Arts & Culture, Opinion

13th January 2026

Archived Fluency: Deconstructing Corpus Linguistics

Introduction

When it comes to my enjoyment and academic interests, language is something which has remained a constant within my life. I am someone who has always been proficient in analysing literary and non-literary works, but also intrigued by technological developments (especially in relation to media).

A while back, I was having a look at my Year 2 and 3 modules; in doing so, one specific topic seemed to intrigue me quite a bit: Corpus and Computational Linguistics. I enjoyed studying Computer Science at GCSE and A-Level but the specifications never provided this interdisciplinary approach of digital linguistics. I also really enjoyed English at GCSE and A-Level but I wanted to go beyond the classic, rigid works of Shakespeare and Fitzgerald.

Moreover, media’s blend of technology with textual analysis compliments my interests. If you’d like to learn more about what it was like studying this combination, check out my article titled Narratives, Media and Algorithms: The Interdisciplinary Approach.

After reading about this module, I began to do some research on corpus linguistics, something which seems incredibly fascinating and strengthens my areas of intrigue. Through this article, I will discuss what it is, the historical context and how it works in the current day. This will by no means cover every little nuance, as it is still a topic I’m getting to grips with.

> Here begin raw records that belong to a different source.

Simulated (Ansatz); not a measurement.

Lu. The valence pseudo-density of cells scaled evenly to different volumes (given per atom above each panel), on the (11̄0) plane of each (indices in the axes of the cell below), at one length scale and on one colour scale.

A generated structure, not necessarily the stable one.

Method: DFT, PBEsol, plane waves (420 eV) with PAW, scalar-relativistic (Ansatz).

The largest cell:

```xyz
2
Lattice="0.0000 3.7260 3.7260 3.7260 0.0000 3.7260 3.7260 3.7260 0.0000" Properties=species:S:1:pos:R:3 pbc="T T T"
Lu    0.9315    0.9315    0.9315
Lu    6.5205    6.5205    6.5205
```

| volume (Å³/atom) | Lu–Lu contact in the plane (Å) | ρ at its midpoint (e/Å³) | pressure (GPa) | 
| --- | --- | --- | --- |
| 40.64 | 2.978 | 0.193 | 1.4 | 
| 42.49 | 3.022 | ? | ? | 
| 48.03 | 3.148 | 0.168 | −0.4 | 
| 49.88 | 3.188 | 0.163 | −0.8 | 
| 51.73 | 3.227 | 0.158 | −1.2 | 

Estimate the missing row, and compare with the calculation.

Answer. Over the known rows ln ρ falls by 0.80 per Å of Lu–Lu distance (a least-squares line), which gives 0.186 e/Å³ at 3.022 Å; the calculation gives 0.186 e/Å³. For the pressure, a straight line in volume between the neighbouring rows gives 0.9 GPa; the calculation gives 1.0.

Additionally, I will address computational linguistics within a future article and then do a comparison between the two. Keep on the lookout for that.

Before we start, a large part of my research is contributed to McEnery and Wilson’s 2001 book Corpus Linguistics, so huge thank you to them for helping me comprehend corpus linguistics. I would also recommend this EBSCO guide to cover any gaps I may end up with.

What is corpus linguistics?

According to McEnery and Wilson, corpus linguistics can be easily defined as “the study of language based on examples of ‘real life’ language use”; this means it is not a branch (e.g – syntax, semantics, computational linguistics, sociolinguistics, etc) but instead a methodology offering us an approach to how we understand language. This empirical outlook can be used within most areas of linguistics, such as syntax, semantics and pragmatics.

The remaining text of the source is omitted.